An ancient sculpture of a Hindu goddess that was stolen from a temple in the Banda district of Uttar Pradesh and trafficked for sale in London in the 1980s will be now be returned to India, the Guardian reports.
The High Commission of India in London is set to formally accept the return of the antiquity, which depicts a seated female deity with a goat head. The ancient stone icon, which dates back to either the 8th or 9th century, was among a group of yogini Hindu figures that were stolen between 1979 and 1982 from the grounds of a temple near the village of Lokhari.
The recovery was facilitated by Christopher Marinello, a lawyer and art restitution expert based in London. Marinello was aided by Vijay Kumar, a specialist in recovering Indian cultural objects to repatriate the piece. The two worked with the Indian’s Archaeological Survey and Directorate of Revenue Intelligence and London’s Metropolitan Police.

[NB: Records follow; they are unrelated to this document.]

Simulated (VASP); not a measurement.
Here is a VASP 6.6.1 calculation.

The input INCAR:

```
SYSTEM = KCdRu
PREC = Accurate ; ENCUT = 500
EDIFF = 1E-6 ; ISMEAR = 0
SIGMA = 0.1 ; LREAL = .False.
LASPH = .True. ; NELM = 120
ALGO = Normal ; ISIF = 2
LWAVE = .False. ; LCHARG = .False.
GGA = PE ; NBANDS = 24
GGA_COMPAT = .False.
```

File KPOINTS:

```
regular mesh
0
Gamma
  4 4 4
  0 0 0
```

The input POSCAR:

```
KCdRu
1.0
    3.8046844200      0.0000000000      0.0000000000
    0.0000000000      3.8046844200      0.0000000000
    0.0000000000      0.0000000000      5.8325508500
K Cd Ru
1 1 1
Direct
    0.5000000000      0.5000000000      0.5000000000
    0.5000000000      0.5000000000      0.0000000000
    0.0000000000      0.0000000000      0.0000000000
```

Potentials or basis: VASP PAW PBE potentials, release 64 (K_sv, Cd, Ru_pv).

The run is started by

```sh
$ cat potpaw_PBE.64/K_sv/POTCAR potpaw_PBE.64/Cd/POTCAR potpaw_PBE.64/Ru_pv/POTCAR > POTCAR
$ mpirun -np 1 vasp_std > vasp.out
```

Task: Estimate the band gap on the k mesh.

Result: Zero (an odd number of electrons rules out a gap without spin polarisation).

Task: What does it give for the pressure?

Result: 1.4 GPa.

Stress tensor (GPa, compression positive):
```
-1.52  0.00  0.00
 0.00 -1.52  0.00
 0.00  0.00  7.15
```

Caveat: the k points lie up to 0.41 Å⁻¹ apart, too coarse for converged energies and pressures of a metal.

When the sculpture was offered for sale in London in 1988, it was estimated to fetch around £15,000 ($19,000). The lot was included in the auction house’s catalogue, but was later pulled from the sale before ever being offered. Despite a five-year-long investigation into the auction house’s dealing of looted antiquities initiated by U.K. authorities that same year, the identity of the consignor of the piece was never revealed. The sculpture was mentioned in British journalist Peter Watson’s 1997 book Sotheby’s: The Inside Story, which examined the auction house’s alleged wrongdoing when it came to the trade of art looted from religious sites.
Decades after surfacing in the auction catalogue where it was being advertised for sale, Marinello found the statue last month in the garden of an English home, where it was covered in moss. The state had suffered visible wear from outside conditions. The owner of the U.K. home where the piece long resided was not aware of the religious object’s history when she hired Marinello’s firm, Art Recovery International, to assist in the sale of works from her estate.
Marinello told the Guardian this case brings to light the “countless looted objects in English gardens and collections related to colonial history.”
A statement from Sotheby’s in the same report noted that the house’s compliance standards for selling antiquities are higher today. Sotheby’s said it is “supported by a world-class compliance team, who work closely with outside authorities to ensure that we operate to the highest level of business integrity.”